US facing Armageddon-scale cyber threat: Spy master
Iran Press TV
Fri Sep 11, 2015 3:52AM
Director of National Intelligence James Clapper has warned of a "large, Armageddon-scale" cyber attack that could "debilitate the entire US infrastructure."
"Cyber threats to US national and economic security are increasing in frequency, scale, sophistication and the severity of impact," Clapper told the House Intelligence Committee on Thursday.
"In my 50-plus years in the intelligence business, I don't recall a time when we've been beset by a greater variety of challenges and risks around the world, both regionally and functionally," he said.
However, he acknowledged that the main concern was the "low to moderate-level cyber attacks" from a variety of hackers, which are imposing increasing costs to "US economic competitiveness and to national security."

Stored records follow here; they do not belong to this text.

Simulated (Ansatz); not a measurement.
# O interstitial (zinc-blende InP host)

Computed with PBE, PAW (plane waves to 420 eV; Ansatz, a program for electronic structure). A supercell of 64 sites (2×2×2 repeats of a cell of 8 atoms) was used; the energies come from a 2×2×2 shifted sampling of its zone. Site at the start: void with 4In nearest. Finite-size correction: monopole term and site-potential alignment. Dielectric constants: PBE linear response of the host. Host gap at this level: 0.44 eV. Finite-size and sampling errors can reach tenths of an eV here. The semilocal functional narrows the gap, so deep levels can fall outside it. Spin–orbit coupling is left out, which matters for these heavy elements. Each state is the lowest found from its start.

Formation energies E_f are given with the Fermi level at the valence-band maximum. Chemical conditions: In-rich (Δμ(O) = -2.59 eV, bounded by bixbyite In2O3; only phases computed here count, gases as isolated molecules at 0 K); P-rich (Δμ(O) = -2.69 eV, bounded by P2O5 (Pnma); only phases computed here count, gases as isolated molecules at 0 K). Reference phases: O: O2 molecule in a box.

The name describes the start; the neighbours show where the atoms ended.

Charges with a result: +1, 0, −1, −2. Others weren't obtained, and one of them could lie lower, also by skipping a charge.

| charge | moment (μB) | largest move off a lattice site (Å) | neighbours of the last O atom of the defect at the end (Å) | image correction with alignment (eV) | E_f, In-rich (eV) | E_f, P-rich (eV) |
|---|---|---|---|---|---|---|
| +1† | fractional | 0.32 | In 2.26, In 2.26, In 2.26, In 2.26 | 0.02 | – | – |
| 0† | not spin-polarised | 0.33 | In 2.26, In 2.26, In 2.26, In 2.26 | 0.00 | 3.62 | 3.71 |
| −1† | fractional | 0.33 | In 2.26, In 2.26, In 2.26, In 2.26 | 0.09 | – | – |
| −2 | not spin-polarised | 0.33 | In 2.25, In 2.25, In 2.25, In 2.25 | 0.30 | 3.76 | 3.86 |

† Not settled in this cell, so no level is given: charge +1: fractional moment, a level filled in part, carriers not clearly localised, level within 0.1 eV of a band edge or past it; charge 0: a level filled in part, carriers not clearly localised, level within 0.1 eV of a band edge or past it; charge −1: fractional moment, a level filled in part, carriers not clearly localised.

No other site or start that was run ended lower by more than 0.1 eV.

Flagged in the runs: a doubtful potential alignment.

The intelligence chief told US lawmakers that cyber espionage against the country will probably increase, in part because hackers face little or no punishment.
'Until such time as we do create both the substance and the mindset of deterrence, this sort of thing is going to continue,' he said.
Clapper specifically referred to China as one of the most active sources of espionage targeting a 'broad spectrum of US interests.'
'Although China is an advanced cyber actor in terms of capabilities, Chinese hackers are often able to gain access to their targets without having to resort to using advanced capabilities,' he said.
The Obama administration has accused China of being behind the recently-revealed hack of federal personnel information, which compromised personal data on some 22 million current and former US government employees.
Beijing, however, says Washington's cyber attack accusations are hypocritical, since intelligence leaks have revealed that the US itself is the most active perpetrator of cyber espionage against foreign countries, especially against China.
The United States is considering imposing sanctions against Chinese companies and individuals it believes are related to the hacking of US trade secrets.
On Thursday, Clapper and other intelligence officials pleaded with lawmakers to pass legislation that would prevent or lessen the effects of ongoing cyber operations against US interests.
A bill, lying dormant in the Senate, would encourage private businesses to share cyber-threat information with the federal government in hopes of averting attacks that are normally spotted too late to stop.